Market movers today

The macro highlight today will be the February US jobs report. We expect nonfarm payrolls growth to moderate to 220k, after effects of warm weather and heavy seasonal adjustments in January fade. Overall, leading indicators suggest that labour market conditions have remained tight amid a recovering growth outlook (see also Research US - Fed finds comfort in retightening financial conditions, 3 March). The FOMC blackout period will begin on Saturday, so Fed still has the option to guide the markets after the Jobs Report.

In Norway and Denmark, inflation figures are on the agenda. We expect Norwegian core inflation to ease to 6.2% in February, which would still be higher than Norges Bank anticipated in the December monetary policy report. Inflation likely also eased in Denmark driven by lower energy prices, but rent prices create additional uncertainty.

In the UK the monthly GDP indicator will give insights into how the economy started into the new year. We expect it to show stagnation on a monthly basis, following a 0.5% decline in December.

The 60 second overview

Bank of Japan: Bank of Japan remained an outlier among global central banks and left its ultra-loose monetary policy unchanged at the last meeting of Governor Kuroda, in line with our expectations. The yen weakened a tad after the decision. Recent data on the Japanese economy has been to the weak side, and hence not supported monetary policy tightening for the time being - the BoJ is not convinced that the current inflationary pressures are persistent. However, we think it is a matter of time before BoJ will start tightening with at least tweaking the YCC during Q2. The outcome of the spring wage negotiations could have a major impact on how soon the BoJ could end its ultra-loose monetary policy. Japan's parliament has now formally approved Kazuo Ueda to succeed Kuroda as governor from April 9.

FI: Yields declined after the weaker than expected jobless claims that sent 10Y US Treasuries back below 4%. This also had a spillover effect on the European markets, where 10Y German government bonds initially had increased some 5-6bp during the day, but ended the day at an unchanged level. The US curve steepened significantly between 2Y and 10Y given expectations that the Federal Reserve may just do 25bp rather than a 50bp hike. The curve was more than 100bp inverse between 2Y and 10Y, but is now below 100bp again.

FX: USD/JPY firmed after Bank of Japan left monetary policy instruments intact. EUR/USD continued the past days' slow move higher ahead of non-farm payrolls. GBP/USD recovered yesterday but is still in the low 1.19s, while both SEK and NOK weakened. EUR/SEK is back at square one where it traded before the Riksbank's U-turn. EUR/NOK has printed a new year high above 11.31 ahead of key CPI data.

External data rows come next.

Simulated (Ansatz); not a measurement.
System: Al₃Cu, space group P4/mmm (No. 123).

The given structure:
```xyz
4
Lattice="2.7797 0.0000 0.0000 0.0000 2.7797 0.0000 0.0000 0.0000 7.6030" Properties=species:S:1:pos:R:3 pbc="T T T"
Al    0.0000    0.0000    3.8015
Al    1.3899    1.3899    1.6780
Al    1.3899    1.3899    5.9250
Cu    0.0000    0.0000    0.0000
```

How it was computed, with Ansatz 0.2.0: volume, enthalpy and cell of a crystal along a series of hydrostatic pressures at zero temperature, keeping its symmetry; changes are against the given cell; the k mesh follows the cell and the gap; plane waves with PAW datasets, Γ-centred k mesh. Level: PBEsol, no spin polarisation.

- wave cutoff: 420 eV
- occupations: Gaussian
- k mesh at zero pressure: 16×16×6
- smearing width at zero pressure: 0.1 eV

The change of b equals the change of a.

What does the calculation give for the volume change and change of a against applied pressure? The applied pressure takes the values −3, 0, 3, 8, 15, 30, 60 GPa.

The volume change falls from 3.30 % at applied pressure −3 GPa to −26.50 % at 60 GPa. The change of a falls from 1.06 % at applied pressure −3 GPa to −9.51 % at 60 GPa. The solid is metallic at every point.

Credit: The secondary corporate bond market was flattish d/d with iTraxx Main unchanged at 76bp, while iTraxx X-over widened 1bp to 397bp. Attention yet again on the primary market with significant new issue activity. In the Nordic space we saw Finnish based Neste print EUR1bn in total divided in two tranches with a EUR500m 6 year Green bond with a 3.875% coupon and a EUR500m 10 year Green bond with a 4.250% coupon.

Nordic macro

Norwegian core inflation surprised strongly to the upside in January, with the annual rate rising to 6.4%. The January numbers are always associated with considerable uncertainty, especially in periods with big price movements. Price increases in many product groups slowed appreciably towards the end of last year, so we reckon that part of the rise in January was a correction of price levels rather than the start of inflation accelerating again. As expected, rents also rose more than normal, as these are linked to inflation in November. There is still great uncertainty, but we expect the annual rate of core inflation to ease to 6.2% in February. This would still be higher than Norges Bank anticipated in the December monetary policy report (5.9 %).

In Denmark, we also expect to see a decline in inflation driven by energy prices, where especially declining market prices for natural gas during recent months creates potential for lower consumer prices. Rents, which make up 19.5% of the CPI, create extra uncertainty in February. Even though Statistics Denmark have started to incorporate rent changes in the CPI on a quarterly basis, it is the February print that reflects the big annual changes. Some rents are indexed to inflation and will hence have risen, although the increase has been capped politically. Rents in especially social housing can to some extent reflect higher interest rates. We expect that rents will boost inflation from February and throughout the rest of the year.

Preliminary unemployment figures for February in the shape of Statistics Denmark's unemployment indicator are also due. Projections based on the weekly figures from the Danish Agency for Labour Market and Recruitment point to unemployment rising from 2.7% to 2.8% in February.